Deployment Guide#

Note

Although this guide uses vCenter, NVIDIA AI vWS can be deployed on any NVIDIA vGPU-supported hypervisor. It’s assumed that all vWS requirements, including licensing, are already configured.

Virtual Machine (VM) Configuration#

  1. Set up a Linux VM in vCenter with the following configuration:

    • vCPU - 16 CPU

    • Memory - 32 GB

    • vGPU Profile - 48Q

    _images/ai-ws-001.png
  2. Install Ubuntu and set up the necessary dependencies listed below:

    • open-vm-tool (reboot required after installation)

    • openssh-server

    • vim

    • net-tools

    • build-essential

    • dkms

    • fuse3

    • libfuse2

    _images/ai-ws-002.png
  3. Blacklist nouveau driver

    $ sudo vim /etc/modprobe.d/blacklist.conf
    $ blacklist nouveau
    $ options nouveau modeset=0
    
    _images/ai-ws-003.png
  4. Update initramfs, then reboot.

    $ sudo update-initramfs -u
    $ sudo reboot
    
  5. Install your preferred remoting protocol (i.e., NoMachine, Horizon, VNC). The rest of this guide will use NoMachine as the remote protocol.
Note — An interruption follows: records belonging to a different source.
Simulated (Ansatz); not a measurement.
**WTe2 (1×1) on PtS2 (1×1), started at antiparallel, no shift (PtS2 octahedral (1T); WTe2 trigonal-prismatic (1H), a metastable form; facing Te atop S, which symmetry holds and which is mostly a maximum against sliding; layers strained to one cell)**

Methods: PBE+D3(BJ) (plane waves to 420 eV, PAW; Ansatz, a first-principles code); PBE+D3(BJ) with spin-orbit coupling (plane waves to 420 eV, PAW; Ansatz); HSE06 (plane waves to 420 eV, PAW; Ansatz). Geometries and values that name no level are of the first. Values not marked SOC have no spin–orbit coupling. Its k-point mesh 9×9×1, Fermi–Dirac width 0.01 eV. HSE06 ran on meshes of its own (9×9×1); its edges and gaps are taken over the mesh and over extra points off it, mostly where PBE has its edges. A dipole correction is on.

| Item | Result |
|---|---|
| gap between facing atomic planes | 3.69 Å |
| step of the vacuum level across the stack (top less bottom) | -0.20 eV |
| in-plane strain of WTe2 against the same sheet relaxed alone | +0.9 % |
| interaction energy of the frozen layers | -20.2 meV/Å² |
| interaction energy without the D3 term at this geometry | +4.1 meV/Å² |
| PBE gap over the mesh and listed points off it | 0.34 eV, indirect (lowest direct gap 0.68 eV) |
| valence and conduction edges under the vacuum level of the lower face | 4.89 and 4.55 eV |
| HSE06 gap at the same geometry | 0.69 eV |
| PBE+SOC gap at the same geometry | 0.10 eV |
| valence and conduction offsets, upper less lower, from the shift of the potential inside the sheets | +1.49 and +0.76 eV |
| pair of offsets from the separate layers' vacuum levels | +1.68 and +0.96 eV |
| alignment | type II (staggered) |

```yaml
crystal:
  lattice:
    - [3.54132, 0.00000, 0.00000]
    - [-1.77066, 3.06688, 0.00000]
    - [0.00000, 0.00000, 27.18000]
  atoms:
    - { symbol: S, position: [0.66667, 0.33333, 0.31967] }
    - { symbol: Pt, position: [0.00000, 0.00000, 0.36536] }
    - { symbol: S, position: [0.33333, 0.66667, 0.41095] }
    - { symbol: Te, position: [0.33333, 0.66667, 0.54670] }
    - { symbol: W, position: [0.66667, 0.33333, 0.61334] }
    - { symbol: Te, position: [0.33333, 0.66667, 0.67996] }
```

  6. Download and install NVIDIA vGPU software.

    $ sudo chmod +x nvidia-linux-grid-xxx_xxx.xx.xx_amd64.deb
    $ sudo dpkg -i nvidia-linux-grid-xxx_xxx.xx.xx_amd64.deb
    
    _images/ai-ws-004.png
  7. Once the driver utility has completed installation, reboot, then run the nvidia-smi command to verify the driver has been installed correctly.

    _images/ai-ws-005.png
  8. At this point, the VM setup is complete. Next, install AI Workbench on the Ubuntu VW. AI Workbench can be downloaded from the NVIDIA website. The installation guide for Ubuntu can be found here. The installation guide for Windows can be found here.

    Note

    After you update AI Workbench on your local computer, you must also update any connected remote locations. For details, see Update AI Workbench on a Remote Computer.

    _images/ai-ws-006.png

Obtain NVIDIA Developer Program Membership and a Personal API Key#

  1. Visit the NVIDIA Developer Program page, click on Join and sign up for an NVIDIA account.

    _images/ai-ws-007.png
  2. Use the NVIDIA Developer Program credential to log into NVIDIA NGC Catalog

    _images/ai-ws-008.png
  3. Click the account name at the top right. In the drop-down menu, select Setup.

    _images/ai-ws-009.png
  4. Click on “Generate API Key” then click on “+ Generate Personal Key”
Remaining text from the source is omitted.